That can only be to our detriment.
I dreamed I gave birth to twin girls. I couldn't give them names because to do so would be to take away all the other potential names they could wear, and there were no names that understood how amazingly wonderfully perfectly delightfully devastatingly existent they were. I couldn't even bring myself to feed them, as that would then ground them in this world, like Persephone and the pomegranate, and they were so much more than that. They didn't need feeding. They didn't need defining. They just were, and they changed everything.

And then I woke up.

The next person who tries to argue with me when I say my subconscious is out to get me gets it in the neck.

Friday, September 04, 2009

I try not to use the phrase "I wish-". I don't like what it signifies. A magic wand. An easy way out. All your desires to just happen, like that, with no effort on your part. As if the universe were listening. As if the universe cared. As if you deserved it. Say it too often, and you start to expect someone to listen, and make it so. You wind up waiting for your wish to be granted without even noticing.

I want nothing I can't do for myself.

So I try not to say it. Obscene words get more action than "I wish". I catch myself if it even enters my thoughts, and I take it all back, that plaintive cry for some sort of intervention, even in the privacy of my own skull, and I do not wish for anything. I will make everything I want to happen through my own efforts or I will live without. That is what I choose. That is what I want.

Sometimes, it is easy to enforce this censorship.

Sometimes, it is not.

Wednesday, September 02, 2009

the roarin' forties care far too much


The Fringe Festival is imminent and YOU MUST SEE VIGILANTELOPE'S SHOW "THE TALE OF THE GOLDEN LEASE", and no, that is not a recommendation, it is a fucking ORDER the damn world will END IF YOU DO NOT SEE THIS SHOW and do you really want that on your conscience NO YOU DO NOT.

We saw this at the Comedy Festival last April. It was a last minute 'what the hell' ticket buy, based on a passing recommendation. I think we saw around five comedy shows all up, Danny Bhoy and Jason Byrne included, and this was the best show of the whole festival, by miles and miles. In fact, it remains the best show I've been to all year. It was spectacularly funny, clever, absurd, with dancing and singing and tomfoolery and, and, you know I am not capable of the lyrical waxing necessary to do these guys justice. It was that fucking OARSUM. Quotes have stayed with us and randomly tossing them out is enough to reduce us to tears STILL.

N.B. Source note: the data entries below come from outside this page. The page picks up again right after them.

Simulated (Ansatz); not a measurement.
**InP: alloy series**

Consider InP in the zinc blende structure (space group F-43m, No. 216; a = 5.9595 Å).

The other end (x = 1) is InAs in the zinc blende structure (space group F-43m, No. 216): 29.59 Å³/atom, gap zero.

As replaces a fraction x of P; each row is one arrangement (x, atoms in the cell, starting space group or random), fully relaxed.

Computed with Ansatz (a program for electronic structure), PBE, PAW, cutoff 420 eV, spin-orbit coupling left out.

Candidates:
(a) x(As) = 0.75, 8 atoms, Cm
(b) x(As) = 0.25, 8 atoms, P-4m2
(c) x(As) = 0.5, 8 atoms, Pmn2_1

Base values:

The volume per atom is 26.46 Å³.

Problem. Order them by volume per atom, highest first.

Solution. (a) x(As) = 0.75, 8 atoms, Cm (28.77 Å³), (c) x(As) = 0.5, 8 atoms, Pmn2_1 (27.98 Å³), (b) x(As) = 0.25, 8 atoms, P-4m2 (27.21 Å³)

Tickets are cheap. Opening night is 2 for 1. 2 for 1! Take your friends. Take your cat. Just do something in character and go. Do something out of character and go.


I also discovered that Mono will be playing at the Hi Fi in December. This is not the Mono that released Formica Blues, this is the Japanese instrumental Mono that puts me in mind of Explosions In The Sky and the new album by Jónsi & Alex (part of Sigur Rós which I discovered by accident when I foolishly entered Polyester Records just to "look around" - you'd think I'd know better by now).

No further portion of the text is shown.